Rather than cool temperatures and the persistent risk of rain – or even snow, as in 2013 – this weekend’s race is set to play out under an Italian heatwave, with the mercury slated to hit 35C late afternoon. And for this year, teams are one-rider short, with only six starters per squad.
Another major change to the Sanremo formula is an upheaval of the route. Race organizers RCS sport was forced to make late amendments to the traditional parcours after local authorities prohibited the race’s passage along the Italian Riviera for fear of loss of tourism due to closed roads during a key holiday weekend.
This year, the peloton heads inland from Milan rather than tracking directly south to follow the iconic Ligurian coastal road, only rejoining the “traditional” finish around 40 kilometers from the finish line in Sanremo.
While the race-defining climbs of the Cipressa and Poggio remain, the new route adds a few extra kilometers to make the race a herculean 299km in length, along with an extra 500 meters of climbing.
While the none-too-tricky slopes of the Cipressa and Poggio and flat final five kilometers and favor all but the heaviest of sprinters, the race’s iconic closing salvo of ascents serve as a springboard for attacks for those not fancying their odds in a straight-up sprint on the Via Roma. Add to that the newly-added grind of the Colle di Nava, and race director Mauro Vegni has forecasted an even more open race that will be “perhaps even tougher.”
A further twist for the 2020 edition will see riders race in six-man teams rather than the standard unit of seven as a result of RCS calling to invite more wildcard teams without overly-swelling the peloton.

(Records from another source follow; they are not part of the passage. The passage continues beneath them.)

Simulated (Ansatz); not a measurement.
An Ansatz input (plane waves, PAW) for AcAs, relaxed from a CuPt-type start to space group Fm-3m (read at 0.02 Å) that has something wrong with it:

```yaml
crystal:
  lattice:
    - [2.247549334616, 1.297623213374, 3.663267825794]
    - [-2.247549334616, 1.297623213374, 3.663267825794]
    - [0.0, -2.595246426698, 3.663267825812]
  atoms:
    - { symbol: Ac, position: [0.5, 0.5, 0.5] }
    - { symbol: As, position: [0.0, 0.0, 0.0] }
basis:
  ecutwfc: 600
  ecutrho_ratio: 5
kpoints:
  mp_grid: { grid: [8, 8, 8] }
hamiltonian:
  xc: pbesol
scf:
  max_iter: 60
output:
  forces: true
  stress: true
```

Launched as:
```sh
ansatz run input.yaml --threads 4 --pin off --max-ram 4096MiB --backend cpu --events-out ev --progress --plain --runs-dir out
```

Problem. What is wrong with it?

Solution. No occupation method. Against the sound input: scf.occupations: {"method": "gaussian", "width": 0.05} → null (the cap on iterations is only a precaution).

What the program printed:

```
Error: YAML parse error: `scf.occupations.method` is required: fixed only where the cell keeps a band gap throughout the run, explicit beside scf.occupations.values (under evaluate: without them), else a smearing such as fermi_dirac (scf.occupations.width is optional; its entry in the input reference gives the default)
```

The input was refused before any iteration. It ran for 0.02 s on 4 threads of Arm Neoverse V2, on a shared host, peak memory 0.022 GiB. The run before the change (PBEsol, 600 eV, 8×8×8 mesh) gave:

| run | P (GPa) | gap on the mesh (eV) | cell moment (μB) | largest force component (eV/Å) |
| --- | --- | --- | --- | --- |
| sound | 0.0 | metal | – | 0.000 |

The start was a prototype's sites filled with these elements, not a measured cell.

While fewer teammates and a tougher course may open out the race, the blazing skies that marked last weekend’s Strade Bianche are set to return Saturday, with temperatures in the mid to high 30’s being predicted. With 300 kilometers to cover, contenders may choose to wait ’til the last possible moment to strike out rather than blowing their top wth an enthusiastic early move.
The race is more open, yet more controlled. It’s hillier, but the sprint finish remains. As always, Saturday’s Milano-Sanremo could be won by almost anyone, at any moment.
Riders to watch and stories to follow
Don’t go gambling your house on them, but the following trio has the chops to win and extra motivation to do so:
Wout van Aert (Jumbo-Visma):
Van Aert has got the form and he’s got the swagger. Having ridden away from an elite group to win Strade Bianche last weekend and matched up against top sprinters at Milano-Torino midweek, the Belgian knows he’s got the legs for a fast finish and the punch for a Poggio attack.
“Now I know when I go to the sprint with those fastmen on Saturday that I should not be afraid,” van Aert said after placing third behind renowned bunch sprinters Arnaud Démare and Caleb Ewan at Torino Wednesday. “It will be much more difficult on Saturday. That should normally be in my favor.”
The 25-year-old has the wind at his sails and the know-how to make it to the pointy end of the action after finishing sixth in 2019.
Philippe Gilbert (Lotto-Soudal):
The Belgian veteran may not be an odds-on favorite, but the wily fox has the racing acumen and all-round skillset to make the front of the action. He also has a huge motivation – winning Sanremo would give him the accolade of winning all five monuments, a feat only achieved by three riders.
“I am putting a lot of pressure on myself to win Sanremo,” Gilbert said earlier this year. “It’s the one that I really want to win … I know it won’t be easy, but everyone said it wouldn’t be easy to win Flanders or Roubaix, and I’ve won both of them.”
How things would play out should the 38-year-old classics star and his young sprinter teammate Caleb Ewan come to the finale together is another matter, however.
Mathieu van der Poel (Alpecin-Fenix)
When is the multi-faceted rider not a talking point? The Dutch superstar has failed to register since the restarted season, with an untimely mechanical ruling him out of Strade Bianche, and poor positioning leaving him unable to contest the sprint at Milano-Torino.
“Getting some decent results in the last couple of races would, of course, have been great but it’s not exactly the end of the world, and there’s certainly no reason to be concerned,” team manager Christoph Roodhoft said Thursday. “Things might be very different again in Sanremo on Saturday. Mathieu is more than ready.”
Never underestimate what van der Poel can do. He may be making his debut appearance at Sanremo and coming off the back of a pair of unsuccessful races, but it could well be third time lucky for the 25-year-old this weekend.
To write a full list of contenders for the podium for Milano-Sanremo would be to write the names of half the peloton. However, here’s the hottest of the other contenders:
- Julian Alaphilippe (Deceuninck-Quick-Step)
- Sam Bennett (Deceuninck-Quick-Step)
- Caleb Ewan (Lotto-Soudal)
- Peter Sagan (Bora-Hansgrohe)
- Fernando Gaviria (UAE-Team Emirates)
- Arnaud Démare (Groupama-FDJ)
- Elia Viviani (Cofidis)
- Vincenzo Nibali (Trek-Segafredo)
- Michał Kwiatkowski (Team Ineos)
- Alberto Bettiol (EF Pro Cycling)
- Greg Van Avermaet (CCC Team)
- Matteo Trentin (CCC Team)
- Oliver Naesen (Ag2r-La Mondiale)
- Alejandro Valverde (Movistar)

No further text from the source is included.